COVER STORY, MAY 2007

A Greener World
Baum Development is creating Green Exchange, the country’s first green business community, in Chicago.
Amy Bigley

Baum Development is building Green Exchange on Diversey Avenue in Chicago.

For the country’s first sustainable business community, Green Exchange developer Baum Development of Chicago is looking to create a green-friendly business environment for retailers and customers.

“Our first goal for the project is to create a venue in which green businesses can grow and flourish,” says Phil Baugh, director of leasing for Baum Realty Group, a sister company to Baum Development. “Our second goal is to help advance the green economy from niche to mainstream, and third, is to help increase public awareness about sustainable products and services, and how sustainability can be incorporated into daily routines.”

Green Exchange is a 250,000-square-foot adaptive reuse development of the former Frederick Cooper Lamp Company factory located at 2545 West Diversey Avenue in Chicago’s Logan Square neighborhood. The redevelopment will feature 80,000 square feet of retail/showroom space on the first and second floors, and 120,000 square feet of office space on the third and fourth floors, with all units ranging from 600 to 62,000 square feet.

With 15 tenants currently committed to the project, Baum Development is only marketing Green Exchange to retailers that offer sustainable products and services, and are actively working to expand the green marketplace and environmental initiatives. Along with signed tenants such as Consolidated Printing, Greenmaker Supply, Distant Village Packaging and Green Building Exchange, Green Exchange is looking to attract a bicycle retailer; a sustainable kitchen showroom; an organic clothing store; an organic restaurant and catering service; green publications; an eco-friendly furniture company; socially responsible investment advisors; green architects and interior designers; a green residential cleaning company; an environmentally conscious beauty salon/spa and an environmentally responsible dry cleaner.

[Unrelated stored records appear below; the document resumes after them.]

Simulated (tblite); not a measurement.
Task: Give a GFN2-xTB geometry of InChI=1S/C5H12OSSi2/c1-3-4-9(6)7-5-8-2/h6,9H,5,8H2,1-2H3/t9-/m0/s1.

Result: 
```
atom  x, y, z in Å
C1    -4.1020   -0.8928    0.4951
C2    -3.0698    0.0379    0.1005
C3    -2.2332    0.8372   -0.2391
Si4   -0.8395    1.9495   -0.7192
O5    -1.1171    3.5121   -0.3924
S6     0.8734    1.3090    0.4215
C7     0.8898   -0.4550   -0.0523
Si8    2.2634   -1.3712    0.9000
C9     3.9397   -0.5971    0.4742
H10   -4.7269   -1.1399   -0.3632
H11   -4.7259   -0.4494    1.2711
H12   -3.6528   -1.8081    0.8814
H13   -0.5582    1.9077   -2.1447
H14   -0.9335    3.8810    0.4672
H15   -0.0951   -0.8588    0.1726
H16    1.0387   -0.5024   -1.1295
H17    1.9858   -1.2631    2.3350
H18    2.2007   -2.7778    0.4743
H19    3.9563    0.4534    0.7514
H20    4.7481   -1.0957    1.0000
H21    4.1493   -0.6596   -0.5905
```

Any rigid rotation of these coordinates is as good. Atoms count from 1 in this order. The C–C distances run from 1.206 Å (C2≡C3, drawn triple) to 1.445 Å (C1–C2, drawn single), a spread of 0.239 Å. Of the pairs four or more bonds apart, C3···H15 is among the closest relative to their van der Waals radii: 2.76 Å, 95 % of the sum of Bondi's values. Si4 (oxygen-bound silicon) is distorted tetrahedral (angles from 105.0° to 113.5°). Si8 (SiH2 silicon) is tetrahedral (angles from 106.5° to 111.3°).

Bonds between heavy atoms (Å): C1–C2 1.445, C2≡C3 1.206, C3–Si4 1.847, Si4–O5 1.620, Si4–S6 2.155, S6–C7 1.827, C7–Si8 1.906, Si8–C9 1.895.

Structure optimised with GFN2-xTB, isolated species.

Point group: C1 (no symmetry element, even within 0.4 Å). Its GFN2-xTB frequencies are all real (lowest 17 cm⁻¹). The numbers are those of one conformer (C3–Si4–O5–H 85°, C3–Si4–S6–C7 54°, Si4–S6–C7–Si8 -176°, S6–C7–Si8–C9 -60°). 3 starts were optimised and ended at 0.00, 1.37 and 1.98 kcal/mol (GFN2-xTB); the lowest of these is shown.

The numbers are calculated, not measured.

“What’s unique about Green Exchange is that we’ve created a business concept that uses sustainability as the competitive advantage,” Baugh explains. “Incredible power and opportunity is created by combining all these like-minded businesses, which are focused on sustainability, under one roof.”

Along with the like-minded business community, Baum is creating www.greenexchange.com, an online green community with expert blogs and bulletin boards offering green products and services, and a database of green businesses and customers that can be used to locate sustainable products, services and events. Tenants will be automatically included in the shared customer database, and will have access to the web site, client newsletter and public relations support.

Creating a concept-focused community helps to establish a reliable and shared customer base for all the businesses involved.

“The idea is that the same person that comes to Green Exchange for low VOC [volatile organic compound] paint will probably also be interested in eating in the organic café, meeting with an interior designer that focuses on green or talking with someone about sustainable investments,” Baugh says. “There’s a real synergy with being able to share customers across that pool.”

Green Exchange is being designed to promote integration among the tenants. The project features a 9,000-square-foot courtyard garden area, shared meeting rooms and a business center, as well as wiring throughout the building so tenants can network to shared resources. The Green Exchange will also host regular networking opportunities for tenants to share ideas, best practices and business referrals. The green world is a very open business community, Baugh notes, where businesses want to help each other improve sustainable initiatives.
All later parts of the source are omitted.